This week on our live show, David Dayen and Ryan Cooper discuss Tuesday’s presidential debate—not so much a debate as a massacre, David notes—and what it might mean for the election. Donald Trump, as he is virtually all the time, was incoherent, spewed blatant lies, and otherwise sounded totally incomprehensible.
Kamala Harris, on the other hand, did an excellent job letting Trump hang himself on his own rope. Her ability to articulate the policy of her potential administration was more mixed. On economics, the campaign still has some work to do in articulating a coherent vision for working Americans. But on abortion and reproductive rights, where Harris has been the administration’s most prominent voice for years, she convincingly made the case for how the administration shares the anger of voters having their rights stripped from them and will fight to protect the right to an abortion, presenting a stark contrast to Trump’s unintelligible rants.
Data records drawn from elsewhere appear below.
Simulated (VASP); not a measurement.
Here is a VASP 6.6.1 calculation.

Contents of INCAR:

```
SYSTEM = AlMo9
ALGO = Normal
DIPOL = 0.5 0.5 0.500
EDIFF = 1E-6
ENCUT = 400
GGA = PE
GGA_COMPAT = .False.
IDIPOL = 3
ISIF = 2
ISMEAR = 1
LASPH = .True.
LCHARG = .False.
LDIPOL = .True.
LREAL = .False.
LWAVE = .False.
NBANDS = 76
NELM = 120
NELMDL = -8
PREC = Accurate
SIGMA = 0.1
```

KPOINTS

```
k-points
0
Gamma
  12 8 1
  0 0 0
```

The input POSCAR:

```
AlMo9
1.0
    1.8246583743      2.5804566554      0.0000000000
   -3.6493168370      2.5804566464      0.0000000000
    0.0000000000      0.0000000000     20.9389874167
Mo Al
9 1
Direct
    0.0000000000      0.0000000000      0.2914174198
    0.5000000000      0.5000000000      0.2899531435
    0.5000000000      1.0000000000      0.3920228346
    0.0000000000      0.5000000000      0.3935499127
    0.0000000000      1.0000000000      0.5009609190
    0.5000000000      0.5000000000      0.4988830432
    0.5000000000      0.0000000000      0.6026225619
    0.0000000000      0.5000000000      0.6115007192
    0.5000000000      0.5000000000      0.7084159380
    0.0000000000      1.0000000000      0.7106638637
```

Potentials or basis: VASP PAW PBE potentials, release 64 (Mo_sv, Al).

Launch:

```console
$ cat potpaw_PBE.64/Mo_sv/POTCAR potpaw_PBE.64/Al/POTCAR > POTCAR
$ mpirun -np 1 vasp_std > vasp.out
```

The most worrying moment of the debate was Trump repeating J.D. Vance’s outrageous lies about Haitian immigrants in Springfield, Ohio, eating household pets, It’s a problem that racist conspiracy theories circulated by dark corners of the internet can be eagerly spread through Donald Trump’s enormous platform, targeting groups of people and encouraging racist violence.
In any case, this will be a very close election, if the flood of direct mail from outside pro-Trump groups targeting swing-state voters (like Ryan!) is any indication. Polls show a very close race, and the far right has made worrying gains among male voters. Is the Harris campaign ready for this challenge?